I spoke at an awesome startup event this week called Startup Empire. It was a sold-out conference with a great set of speakers including John Baker from Desire2Learn, Dan Debow from Salesforce, Harley Finkelstein from Shopify and Michael Litt from Vidyard and others. You can scroll down for my slides.
I decided to focus on what I think of as the “Foundational Elements” for a successful sales and marketing strategy at a startup. As startup people we’ve heard many, many stories of magic marketing tactics had a big impact on the business. We talk less about the daily grind of testing and discarding failed marketing programs that don’t deliver much of anything. As much as we love stories of specific examples of the hacks that grew successful companies, rarely are those tactics applicable to the business we are trying to run right now.
In my experience, starting with tactics is the wrong way to go about it. That’s because perfectly executed tactics layered over a flawed foundation will fail.
The Foundational Elements are:
Deep customer knowledge – A foundation of customer knowledge is really important. This has to go way beyond “we sell to SMB’s” and should include the unique characteristics of your target customers, their big pain points, where these prospects gather and how they learn about new products and solutions.
Messaging – Every campaign and sales call relies on your ability to communicate what you do in a way that gets prospects excited to hear more. That messaging needs to describe your unique value in ways that your customers can easily understand, articulates how you are different from other alternatives and points to proof that what you claim is actually true.
Understanding the buying process – Every customer segment makes purchase decisions in different ways. How they move along this journey and where they might be getting stuck is really important to understand. Chart 19 and 20 describes this in more depth and talks about the importance of mapping tactics to a buying journey.
Always love your perspective (how’d you get to be so smart?!)

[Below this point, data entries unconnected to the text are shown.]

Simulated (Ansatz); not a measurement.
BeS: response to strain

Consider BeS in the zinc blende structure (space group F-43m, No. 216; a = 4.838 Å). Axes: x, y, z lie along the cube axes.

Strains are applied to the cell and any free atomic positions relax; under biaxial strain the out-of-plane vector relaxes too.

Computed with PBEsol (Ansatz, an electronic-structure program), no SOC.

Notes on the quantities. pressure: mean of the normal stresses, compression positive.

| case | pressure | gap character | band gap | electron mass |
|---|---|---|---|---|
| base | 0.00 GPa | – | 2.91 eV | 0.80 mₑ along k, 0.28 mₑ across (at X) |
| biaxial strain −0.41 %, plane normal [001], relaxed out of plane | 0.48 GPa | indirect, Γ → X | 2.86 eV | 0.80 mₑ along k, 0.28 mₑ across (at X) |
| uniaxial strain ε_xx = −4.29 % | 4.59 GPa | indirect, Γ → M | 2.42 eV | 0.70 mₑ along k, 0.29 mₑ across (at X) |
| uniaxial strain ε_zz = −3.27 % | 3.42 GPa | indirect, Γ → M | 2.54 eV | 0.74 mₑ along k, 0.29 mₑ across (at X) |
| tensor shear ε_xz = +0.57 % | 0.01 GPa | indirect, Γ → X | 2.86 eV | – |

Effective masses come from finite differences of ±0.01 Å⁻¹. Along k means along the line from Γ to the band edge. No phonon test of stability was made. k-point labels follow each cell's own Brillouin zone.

I’m a big fan of Pragmatic Marketing – specifically, their “grid” (http://www.pragmaticmarketing.com/about-us/framework) – the continuum illustrating their approach for product development and go-to-market. They make the point that, in an ideal world, you would start from the far left in Strategy and work your way right … but instead (sadly, all-too-often) companies start at the far right and work their way left … and STOP at “Planning”. *sniff, sniff*
Thanks Dave!
I did Pragmatic training like a million years ago (so long ago that it was actually Craig Stull that taught the class – which was pretty amazing). Their stuff was literally the only training I did back then that was even remotely relevant to what I was doing at a tech startup. He really hammered us on the fact that understanding your customer was the critical staring point for everything.
Since then, I think the best stuff I’ve been exposed to has been Steve Blank’s stuff around Customer Development. It’s funny – I hardly meet any startups that admit that they haven’t read his stuff but I don’t see a lot of companies doing an awesome job at customer development. Probably because it’s just plain hard to do.
I remember Craig – met him back in 2000 while a Prod. Mgr. in Bay Area. Years later, I took the EPM course with Adele Revella (also amazing!) who hammered home the importance of buyer persona research … not only as a critical foundation for all go-to-market activities, but as marketing’s CORE COMPETENCY within the organization – we’re not just the “t-shirt and website” department. File under: professional epiphany! Love her.
I agree – it’s weird that companies don’t spent more time on cust. dev. It is hard work, but I also think there are other unfortunate factors at play: from a product perspective, too many assumptions are made internally about customer needs – and when combined with pressure to ship, people get lulled into a false sense of security by these assumptions (“Of course we’re solving their pain points”). From a brand perspective, a lot of companies – large ones in particular – still structure themselves and operate like Don Draper: a focus on creative execution of mass advertising to demographics (not individuals or personas). In this world, I can understand why they scratch their heads when I suggest we need to get more granular.
OMG – I am a seriously big Adele Revella fan too – she’s so smart about this stuff!
Great post April. I’d argue that these foundational elements don’t just apply to start-ups. Too often big brands get sucked into their own internal perceptions and fail to take a deep look at who their customers are and what they actually are looking for (the Value Prop).
Thanks Tamera!
Yes, I agree with that. In particular I think big companies get thinking that they understand customer buying behavior so well that they don’t have to pay attention any more. Then suddenly the market changes which drives a change in the way customers behave, and then by the time everyone realizes what’s happening – it’s too late.